Bus Factor
April 27, 2017
When you hear the term “bus factor,” I imagine a few different images come to mind. Maybe it’s the impending headlights of a bus heading straight for you or a fleet of busses trekking across the country. In and of itself, the term bus factor doesn’t sound like a negative term. On the contrary, it almost sounds powerful, unless you have already been exposed to it, or have experienced it firsthand.
The term bus factor represents the risk an organization or team takes when only one or a few individuals have key knowledge or skills which are not possessed by others on the team or organization.
To evaluate the bus factor in an organization or team, ask the question, what would happen if this person was no longer available or “hit by a bus” (hence the term)? Would the team be able to survive and at what cost? If the answer to that question results in not being able to operate without that individual, then the bus factor is very high and immediate attention is needed.
In smaller organizations, bus factor is common and almost unavoidable. As growth occurs and teams expand, it is also common for the bus factor to rise. This is because new employees, hired during a reactionary growth period, hit the ground running and pick up new tasks or simple tasks and begin to create their own bus factor while solidifying the bus factor of those already on the team.
Mitigating bus factor is an intentional process and sometimes a difficult one. Many of those holding onto knowledge and skills will feel vulnerable, and even expendable, when approached about passing items off. They will often react defensively and resist the change. As a company grows it is imperative to reduce and even remove bus factor in order to make continued and even exponential growth scalable.
The team I work with was wrought with bus factor, and it was only getting worse. We needed to do something quickly before it devastated our productivity. Our team of developers is a distributed team (not collocated), and essentially made up of two teams, one in each location, making this challenge even more daunting. So we did what seemed counter-intuitive, but necessary, we setup team leads and assigned them team members that are not collocated to them. Each team lead was given specific challenges to rotate the work items and a pair program was developed to share knowledge.
What came of this process was nothing short of miraculous. Efficiencies are skyrocketing, and team morale is continuing to rise. Why? Because team members get to work on different projects all the time. They are no longer pigeon-holed for the bus factor project only they were stuck on, even if they were the ones intentionally holding on. Queues are shifting and workloads are much more balanced.

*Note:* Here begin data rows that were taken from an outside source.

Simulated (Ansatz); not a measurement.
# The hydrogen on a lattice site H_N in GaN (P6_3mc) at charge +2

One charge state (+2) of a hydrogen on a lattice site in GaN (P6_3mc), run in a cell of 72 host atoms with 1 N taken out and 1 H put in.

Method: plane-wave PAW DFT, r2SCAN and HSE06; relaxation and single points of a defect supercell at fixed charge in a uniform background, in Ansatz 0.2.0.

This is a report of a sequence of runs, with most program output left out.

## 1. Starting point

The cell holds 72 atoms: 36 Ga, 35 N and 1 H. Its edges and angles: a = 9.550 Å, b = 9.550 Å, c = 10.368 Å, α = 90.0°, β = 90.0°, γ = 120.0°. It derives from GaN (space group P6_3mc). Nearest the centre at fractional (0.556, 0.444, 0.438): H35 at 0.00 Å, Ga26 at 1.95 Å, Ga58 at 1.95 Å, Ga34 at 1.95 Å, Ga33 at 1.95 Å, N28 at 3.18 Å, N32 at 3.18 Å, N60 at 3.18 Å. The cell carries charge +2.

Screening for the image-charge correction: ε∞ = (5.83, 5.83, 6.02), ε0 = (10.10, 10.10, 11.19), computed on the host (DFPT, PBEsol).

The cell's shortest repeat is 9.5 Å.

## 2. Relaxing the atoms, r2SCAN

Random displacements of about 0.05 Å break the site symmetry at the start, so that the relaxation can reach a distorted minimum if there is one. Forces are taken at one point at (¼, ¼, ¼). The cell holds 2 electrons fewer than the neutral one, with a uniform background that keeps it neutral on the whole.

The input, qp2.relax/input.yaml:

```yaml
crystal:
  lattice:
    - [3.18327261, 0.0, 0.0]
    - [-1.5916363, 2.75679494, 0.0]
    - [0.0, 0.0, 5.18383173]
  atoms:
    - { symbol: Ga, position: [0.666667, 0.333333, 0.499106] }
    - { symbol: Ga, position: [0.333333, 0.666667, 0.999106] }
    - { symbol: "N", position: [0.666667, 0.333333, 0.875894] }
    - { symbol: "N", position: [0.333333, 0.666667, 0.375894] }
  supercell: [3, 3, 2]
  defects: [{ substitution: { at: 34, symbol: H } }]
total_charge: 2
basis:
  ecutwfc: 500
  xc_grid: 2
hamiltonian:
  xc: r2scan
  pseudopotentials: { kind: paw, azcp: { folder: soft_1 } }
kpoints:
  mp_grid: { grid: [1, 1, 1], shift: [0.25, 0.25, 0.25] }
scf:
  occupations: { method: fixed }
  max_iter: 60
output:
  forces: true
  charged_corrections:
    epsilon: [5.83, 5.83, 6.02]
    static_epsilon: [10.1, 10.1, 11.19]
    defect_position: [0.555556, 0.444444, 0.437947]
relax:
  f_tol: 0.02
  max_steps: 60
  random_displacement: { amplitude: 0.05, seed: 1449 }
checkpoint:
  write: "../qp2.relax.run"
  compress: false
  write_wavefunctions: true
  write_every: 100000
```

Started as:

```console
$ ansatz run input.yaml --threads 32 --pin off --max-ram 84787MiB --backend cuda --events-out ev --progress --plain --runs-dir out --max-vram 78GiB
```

Benefits of Removing Bus Factor
– Knowledge and skills that are scalable
– Better leadership that communicates and shares
– Better collaboration and trust among the team
– Employees who provide value instead fearing being expendable
Side Effects of Bus Factor
– Siloed knowledge and skills
– Lack of sharing and trust among team
– Poor collaboration
– Selfish mentality
– Log jams in queue waiting for one person to work on them
It is essential to reduce and even remove bus factor, whenever identified, in order to reduce risk and improve efficiency. It is a difficult challenge to overcome if you are facing it, but one well worth the fight!